My friend and I (both new to RoR) were having a discussion today about
whether or not you could build an exact replica of eBay using on Ruby
on Rails. I think that it could in fact be done, or at least a very
close model of the same concept. My friend seems to think that maybe
in fact, it could not be done.
What are your thoughts? Could an eBay clone be built using only Ruby
on Rails? What do you think would be the pitfalls of doing it? We are
both pretty new to Rails, but the topic did certainly ignite me to do
some thinking and searching into how it would be built and how it
could be done.
Ruby on Rails provides an excellent framework for working with data-
driven websites. I would say "Of course, it can be done". It
certainly would be a big task, but it would be possible. You would
model your data with ActiveRecord and Migrations. Consider using
Ferret or something for fast indexed searching. Build your user-
interface. Sprinkle it with AJAX through Rails AJAX helpers.
Optimize, optimize, optimize. I think you would need to lay out the
application with good partial rendering so as to take advantage of
caching as much as possible. Deploy with a scalable architecture with
Mongrel. You can model the concept, it's just a auction website.
Just like any large-scale application, it would take some work. I
have to say it, I love rails. It gives you a lot of great tools to
work out a site, without over-controlling your design. You are pretty
free to mold the framework to your app.
Yes. You could certainly build an ebay clone using Ruby On Rails. You
could also build an ebay clone using Java, .Net, PHP, Perl, Lisp, C,
C++, etc.
What would vary between these solutions would be the amount of effort to
build it, the maintainability and the amount of hardware necessary to
serve it.
I was thinking the only part that may be difficult to build/manage
would be the user account side of things. Things like the "My eBay"
where you can keep track of past purchases, watched items, etc. That
seems to be the hardest part to me, however, being a new Rails user, I
may just not be familiar enough with it to see how to implement that
easily.
Is there a lot of functionality built into RoR for managing user
accounts and user info? User info, storing payment info, keeping track
of what people have viewed, purchased, or wishlisted? This where I was
thinking it may get a little tough.
Is there a lot of functionality built into RoR for managing user
accounts and user info? User info, storing payment info, keeping track
of what people have viewed, purchased, or wishlisted? This where I was
thinking it may get a little tough.
Rails is not a toolkit that will do things for you, it’s a framework built on top of a programming language. Those things you mentioned are nothing more than records in a database. As was said before, any programming language can do that just fine. The trick will be laying out the data in a way that makes sense.

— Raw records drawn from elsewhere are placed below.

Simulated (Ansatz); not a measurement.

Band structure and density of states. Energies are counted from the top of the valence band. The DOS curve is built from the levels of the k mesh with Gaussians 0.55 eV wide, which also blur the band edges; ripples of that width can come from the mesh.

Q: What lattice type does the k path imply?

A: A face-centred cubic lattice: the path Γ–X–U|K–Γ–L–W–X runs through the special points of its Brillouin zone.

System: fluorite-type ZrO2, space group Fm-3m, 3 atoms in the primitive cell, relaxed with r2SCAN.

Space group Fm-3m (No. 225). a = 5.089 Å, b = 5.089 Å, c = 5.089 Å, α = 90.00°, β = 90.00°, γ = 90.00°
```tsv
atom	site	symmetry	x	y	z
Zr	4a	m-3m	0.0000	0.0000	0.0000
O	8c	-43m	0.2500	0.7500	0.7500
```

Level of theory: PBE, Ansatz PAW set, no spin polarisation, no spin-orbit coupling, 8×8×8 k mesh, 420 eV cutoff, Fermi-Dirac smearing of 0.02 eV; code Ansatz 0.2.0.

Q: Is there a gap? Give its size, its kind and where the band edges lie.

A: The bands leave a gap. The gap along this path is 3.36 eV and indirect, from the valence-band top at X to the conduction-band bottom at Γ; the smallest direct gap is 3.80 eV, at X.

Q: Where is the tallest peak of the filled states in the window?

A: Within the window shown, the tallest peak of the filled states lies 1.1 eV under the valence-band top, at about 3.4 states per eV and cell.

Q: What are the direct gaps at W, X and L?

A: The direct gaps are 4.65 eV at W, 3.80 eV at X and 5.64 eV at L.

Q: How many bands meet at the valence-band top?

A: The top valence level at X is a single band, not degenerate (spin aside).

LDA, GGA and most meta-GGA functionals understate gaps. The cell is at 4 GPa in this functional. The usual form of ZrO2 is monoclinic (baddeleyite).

That said, most large scale operations do a lot of their own custom coding for databases, web servers, etc… because they need that specialized performance. Apache + mongrel probably won’t cut it for an operation as big as eBay, but it would be neat to see someone try.
I see what you are saying Brian, and I am starting to really
understand the whole Rails framework. In fact, I am glad that it is
not just a toolkit that does those things, it makes learning it and
building it that much more rewarding.
My original idea is to build an "eBay type" site, that incorporates
some of the same features that eBay currently uses. Obviously, not
nearly on that same scale, as what I have planned is intended to stay
local to my area. I am certainly going to build it and see how it
goes. The challenge, along with learning a totally new language, has
interested me enough to go for it.
The question of whether eBay can be built with Rails is borderline
silly. Amazon, eBay, etc... all massive websites like that are huge
custom stacks of heterogeneous technologies.
The idea here is not so much the huge scale of eBay, but whether the
same eBay functionality could be accomplished with Rails. And I do
believe in fact that it can be accomplished.
I understand that the huge powerhouse sites are running on a myriad of
custom technologies, practices, and standards. Obviously, if I wanted
this site to serve millions of users everyday, it would most likely
not hold up based solely on Rails. But that was not the point on this,
the idea here about the functionality, not scalability.
The answer maybe yes or no, depending on what you mean.
If you mean, "does Rails provide all the functionality of eBay, out of
the box" then the answer is obviously no, and it would be the same for
any web app framework you care to choose.
If you mean, "can one implement all the functionaliy of eBay, starting
from what Rails provides" then the answer is obviously yes and it
would be the same for all Turing-complete languages capable of
handling standard I/O ever since the common gateway protocol was
invented in the last century.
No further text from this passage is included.